Perfectionism has become one of the great afflictions of our time. Everything must be perfect. The body. The career. The family. The home. Our lives on Instagram. But here’s the truth nobody talks about: The perfect human being doesn’t exist. It never has. And the chase for this phantom keeps millions trapped in a hamster wheel of stress, exhaustion, and constant dissatisfaction.
In this article, I share how I was enslaved by perfectionism’s tyranny – until my body said stop. And I give you concrete tools to break free. Not theoretical ideas, but experiences from my own journey and from hundreds of people I’ve helped over more than twenty years as a life coach and shaman.

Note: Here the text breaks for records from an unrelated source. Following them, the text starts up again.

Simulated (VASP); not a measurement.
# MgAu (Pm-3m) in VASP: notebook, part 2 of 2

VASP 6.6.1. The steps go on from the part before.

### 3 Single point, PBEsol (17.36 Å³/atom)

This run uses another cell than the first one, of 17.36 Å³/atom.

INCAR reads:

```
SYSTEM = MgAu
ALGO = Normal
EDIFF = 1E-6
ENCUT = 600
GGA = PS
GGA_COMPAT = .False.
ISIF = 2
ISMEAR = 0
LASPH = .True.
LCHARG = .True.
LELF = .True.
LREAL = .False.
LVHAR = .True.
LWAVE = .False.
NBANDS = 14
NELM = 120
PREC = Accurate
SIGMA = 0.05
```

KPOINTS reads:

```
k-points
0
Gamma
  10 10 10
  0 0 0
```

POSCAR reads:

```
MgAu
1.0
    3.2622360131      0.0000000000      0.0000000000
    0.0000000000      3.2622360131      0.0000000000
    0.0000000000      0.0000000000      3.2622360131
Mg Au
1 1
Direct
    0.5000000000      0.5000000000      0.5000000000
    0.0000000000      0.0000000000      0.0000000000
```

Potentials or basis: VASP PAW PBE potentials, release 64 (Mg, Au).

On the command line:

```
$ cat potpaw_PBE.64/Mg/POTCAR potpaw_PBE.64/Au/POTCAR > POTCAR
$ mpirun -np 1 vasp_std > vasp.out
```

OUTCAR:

I was once proud of being a perfectionist
It was part of who I was. My identity. My strength.
Or so I thought.
Everything had to be 100 percent. Every report. Every presentation. Every project. I constantly strived to make things better and better. Even the greatest success was never good enough – because everything could always be even better. Even more polished. Even more refined.
It was never enough.
As a civil engineer and business leader, I had learned to optimize everything. Processes. Systems. Results. People. Myself. I treated life like an engineering project – something that could and should be fine-tuned to perfection.
I remember how I could sit until late at night working on a report that was already good enough. But “good enough” wasn’t in my vocabulary. I chased the perfect word choice, the perfect phrasing, the perfect structure. Hours and hours passed. My family waited. My body screamed for rest. But the perfectionist in me was deaf to everything except the demand for more.
In December 2003, the entire system collapsed.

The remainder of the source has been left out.